The study tested whether irregular verb patterns (ABB) in Germanic languages are more likely to emerge and persist when they mark semantic distinctions, using data from 107 verbs across 14 languages and a phylogenetic model. It found a greater long-term preference for the ABB pattern when narrative past tense extends to past participle, supporting the preservation of irregularity over active irregularization.

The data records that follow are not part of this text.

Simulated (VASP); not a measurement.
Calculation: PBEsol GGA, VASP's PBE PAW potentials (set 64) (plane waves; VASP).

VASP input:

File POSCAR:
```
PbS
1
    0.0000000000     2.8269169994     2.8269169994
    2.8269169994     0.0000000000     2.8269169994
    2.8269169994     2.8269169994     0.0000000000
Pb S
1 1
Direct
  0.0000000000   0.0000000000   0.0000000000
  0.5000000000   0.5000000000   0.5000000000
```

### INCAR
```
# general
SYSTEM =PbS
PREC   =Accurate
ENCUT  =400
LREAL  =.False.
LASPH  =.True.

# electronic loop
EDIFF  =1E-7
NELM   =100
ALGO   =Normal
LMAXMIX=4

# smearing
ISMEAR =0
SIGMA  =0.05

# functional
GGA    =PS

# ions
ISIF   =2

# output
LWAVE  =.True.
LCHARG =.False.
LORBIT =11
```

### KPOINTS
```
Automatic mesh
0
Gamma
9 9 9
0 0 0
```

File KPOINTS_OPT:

A large body of research on morphological paradigms makes the prediction that irregular morphological patterns of allomorphy are more likely to emerge and persist when they serve to mark important functional distinctions. More specifically, it has been observed that in some Germanic languages in which narrative past tense is expressed by the past participle, there is a greater affinity for stem allomorphy shared by preterite forms and past participles to the exclusion of present forms (the so-called ABB pattern), as it serves to enhance marking of the binary semantic opposition between present and past. Using data from 107 cognate verbs attested across 14 archaic and contemporary Germanic languages and a novel hierarchical phylogenetic model, we show that there is a greater long-term preference for this alternation pattern in situations where narrative past tense has been extended to the past participle, confirming this hypothesis. We further elucidate the mechanisms underlying this association, demonstrating that this association holds because verbs with the ABB pattern are more likely to preserve it in situations where it marks an important binary semantic opposition; however, there is less evidence that the ABB pattern is extended to verbs with different patterns under the same circumstances. These results bear on debate as to whether the distribution of irregularity we observe cross-linguistically is due primarily to (1) the preservation of irregular patterns or (2) an active drive toward irregularization in certain contexts, and are more in line with the first hypothesis.